This entry is one installment of a two-part series on waste diversion and landfilling practices in the Regional District of East Kootenay. In this post, Wildsight’s Kimberley Cranbrook branch reports on a tour of the Central Materials Recycling Facility in Cranbrook.
Early efforts to recycle in our region can be credited to community volunteers, private enterprise and the East Kootenay Environmental Society (now Wildsight), starting with a fine paper recycling initiative in the late 1980s. In the early days, volunteers sorted and baled collections in a donated warehouse space, where they were picked up and trucked to Calgary for brokerage. Fast forward to today, and recycling is now a part of the Regional District of East Kootenay’s (RDEK) greater Solid Waste Management program.

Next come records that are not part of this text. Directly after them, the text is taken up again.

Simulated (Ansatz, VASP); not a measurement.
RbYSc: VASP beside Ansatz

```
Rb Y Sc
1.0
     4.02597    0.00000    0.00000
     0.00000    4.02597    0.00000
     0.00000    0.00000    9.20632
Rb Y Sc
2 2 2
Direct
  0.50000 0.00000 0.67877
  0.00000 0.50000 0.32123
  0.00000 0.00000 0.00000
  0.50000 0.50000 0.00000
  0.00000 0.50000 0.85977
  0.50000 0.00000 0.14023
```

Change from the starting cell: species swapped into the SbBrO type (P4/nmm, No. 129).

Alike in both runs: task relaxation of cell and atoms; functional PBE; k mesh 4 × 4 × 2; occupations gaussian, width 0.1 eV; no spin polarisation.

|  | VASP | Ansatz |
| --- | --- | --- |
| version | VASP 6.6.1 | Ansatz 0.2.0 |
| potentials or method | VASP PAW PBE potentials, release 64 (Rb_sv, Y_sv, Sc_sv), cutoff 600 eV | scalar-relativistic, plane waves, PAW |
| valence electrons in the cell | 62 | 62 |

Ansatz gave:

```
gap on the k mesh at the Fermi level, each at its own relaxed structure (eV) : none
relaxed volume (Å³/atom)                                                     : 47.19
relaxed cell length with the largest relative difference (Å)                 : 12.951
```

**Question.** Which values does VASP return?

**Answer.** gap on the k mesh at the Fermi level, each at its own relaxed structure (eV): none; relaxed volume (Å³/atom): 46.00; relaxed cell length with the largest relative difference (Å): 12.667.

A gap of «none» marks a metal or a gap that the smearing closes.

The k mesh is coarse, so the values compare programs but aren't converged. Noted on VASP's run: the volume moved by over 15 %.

In addition to fine paper, the Regional District now collects cardboard, numbered plastics 1-6, glass, tin and plastic jugs via the iconic yellow bins. No matter where they are collected in the East Kootenay, the contents are ultimately bound for Southeast Disposal’s Central Materials Recycling Facility (MRF) on Cranbrook’s Industrial Road. Over 6,000 tonnes of recyclable materials are sorted, packed and trucked away from the MRF every year. It is one of the few remaining hand-sort facilities in our province, though it’s not entirely free of automation: recent upgrades have reduced the facility’s payroll to just ten staff.
How the Facility Works
Once delivered to the MRF, materials are conveyed through a series of mechanical and human sorters. First, workers remove misplaced waste. Next, materials meet the facility’s cardboard blade sorter, which mechanically separates large boxes and flat sheets that will eventually be sent to a broker. A rotating magnet follows, pulling the majority of aluminum cans to be later shipped to be shredded, melted and reconstituted into new vessels. Remaining materials run a gauntlet of six more hand-sorters (two coarse, four fine) before only newspaper remains at the end of the line.
The majority of plastics (save returnable bottles) are sent to Merlin Plastics to be reconstituted into an array of raw materials. Any number of different brokers or processors are shipped what remains, most of them located in Washington or on the BC Coast. All told, the Regional District is able to recoup approximately a third of their processing fees in the fair market value of recyclable goods every year.
What Everyone Should Know About Recyclables, and Non-Recyclables
Though materials are deposited in the yellow bins with the best intentions, not all contents qualify as “recyclable”. MRF facility staff claim Styrofoam (labelled No. 6, but not recyclable through conventional streams) and cardboard milk cartons to be some of the most common waste materials sorted out to be landfilled. Though historically our region has recycled glass, there’s currently no market for what is known as “co-mingled” (or multi-coloured) glass. Ultimately, all glass in the East Kootenay is crushed to reduce its volume and subsequently landfilled. On the flip side, a shocking amount of clean cardboard still winds up in our regions transfer stations, not recycled, but wasted.
If facility staff would like to see more of certain materials coming through the MRF instead of the trash, it would certainly be plastic shopping bags. Brokers of recyclables will take anything from the most filmy bulk bags to the stiff shopping bags acquired at clothing stores, provided they’re light in colour (black bags are non-merchantable). Perhaps more surprising is the demand from brokers for hard plastics, including CDs and CD cases (though plastic toys won’t fly). And users, take note, what won’t be accepted through the yellow bins can often be taken to the Cranbrook Bottle Depot, which acts as a satellite depot for Recycle BC.
The Three Rs
But what of the other two Rs? Children of the late 80s and 90s will remember public service announcements encouraging them to reduce and reuse materials before they send them for recycling. Each piece of recycling takes a vast amount of energy to produce through extraction, processing, and transportation, and then to recycle in reverse order. The global market makes recycling feasible, but there are losses along the way: materials are only recycled when there is a market for them, and each reconstitution leads to a loss in material integrity. We can be thankful our recycling program has come so far, but let’s not lose sight of the order of operations: reduce the packaging and single-use items you purchase, reuse them in your own home, then recycle.
What’s Next for Recycling in Our Region
The East Kootenay might be in the twilight years of yellow bins and person-powered facilities. Fully automation is becoming the norm, and may soon be seen further within the BC Interior. While Recycle BC was once cool to the RDEK’s open-source bin system, the organizations have recently expressed interest in collaborating to bring more producer-focused recycling to the area. For now, Southeast’s facility manager Jerome and his team enjoy reliable full-time employment at a living wage, and East Kootenay residents can be rest assured that a real live person will make sure their recycling winds up where it should.